Big gaps, no answers, in Airbus company disaster findings

The information offered by senior investigator Alan Bouillard on July 2, one month after Air France Rio-Paris flight 447 plunged into the Atlantic killing all 228 people aboard indicates either that the inquiry is stumped or that information is being withheld.
What he reported was that the doomed airliner did not break up in the air but dropped like a stone without any established cause and shattered from the force of its impact with the water. Before hitting the sea, it sent out 24 automatic signals of technical glitches, including a warning of falling air pressure in the cabin. None of them, said Bouillard, should have immobilized the aircraft, but they did indicate that the flight crew who should have switched the plane to manual control had failed to do so.
This final admission deepened the mystery, because the French investigators could not explain what happened to the pilots and why they failed to take control of the ailing flight.
Bouillard went on to disclose that all 55 of the bodies recovered from the ocean were not wearing inflatable life vests and none of the vests were found floating in the water. Therefore, neither crew nor passengers had any inkling of the disaster before it was upon them and, in fact, no distress signal was beamed by the crew.
American aviation experts were quick to pounce on the gaps in the French report:
First: How could they be sure without examining the bodies that the Airbus broke up only when it slapped down on the water? All the remains are held by the Brazilian authorities who refuse to give France their autopsy findings.
Second: Why has the French government, the investigators and the bereaved families failed to demand the findings and the handover of the bodies? Brazil has so far issued no statements to the public.
Third: The investigators were too quick to assume the plane broke up on impact with the water because not enough fragments were recovered to establish this conclusion definitively. Clint Oster, an aviation expert at Indiana University, offered the opinion that the 600 fragments recovered show that most of the fuselage hit the water but not necessarily every part of it – in which case it could have broken apart earlier and been the cause of the crash.
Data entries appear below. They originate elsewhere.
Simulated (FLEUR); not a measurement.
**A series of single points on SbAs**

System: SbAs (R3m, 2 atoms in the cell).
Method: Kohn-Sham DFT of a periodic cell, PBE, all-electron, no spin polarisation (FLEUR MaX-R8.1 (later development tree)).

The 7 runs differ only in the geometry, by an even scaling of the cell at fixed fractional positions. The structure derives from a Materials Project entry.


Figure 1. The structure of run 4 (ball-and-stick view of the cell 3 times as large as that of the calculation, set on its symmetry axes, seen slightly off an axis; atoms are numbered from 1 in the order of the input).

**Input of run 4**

Fourth: American aviation sources denounced as irresponsible the assertion by Philip Swan, a member of the French team of investigators, that there was no need to ground all the Airbus 330 models in service until the inquiry is complete. Swan maintained that their systems’ reliability had been established in tens of millions of flying hours.(There are more than 5,000 Airbus craft of different models in service with the world’s airlines.)
Another American expert retorted: “They have not looked into the myriad instances of computerized control system glitches that have occurred in those ‘tens of millions of hours’ and how they might well be related to a series of cascading events that may have doomed Flight 447.”
Thursday, July 2, after a second Airbus disaster – A Yemenia Airbus 310 plunged into the Indian Ocean just off the Comoros islands, killing all 153 people aboard except for a lone survivor – the Comoran vice president Idi Nadhoim bitterly accused Paris of failing to warn his government about technical faults.
In an interview to France 24 television, Nadhoim said: “It would have been easier for us if France had communicated with us their list of Airbus planes that are not good to fly, which is not the case.”
He was referring to French transport minister Dominique Bussereau’s comment Tuesday, June 3, that ever since 2007, the French have known about faults in the Airbus systems.
“What is this discrimination between French passengers that have to be protected in France,” the Comoran vice president asked, “and those French people who are left to fly in these kinds of planes?”
He was talking about the Comorans who died in the crash on their way from Paris to the capital of Moroni. They all carried French passports.
Airbus employs 57,000 staff in four European countries and has just opened a plant in China.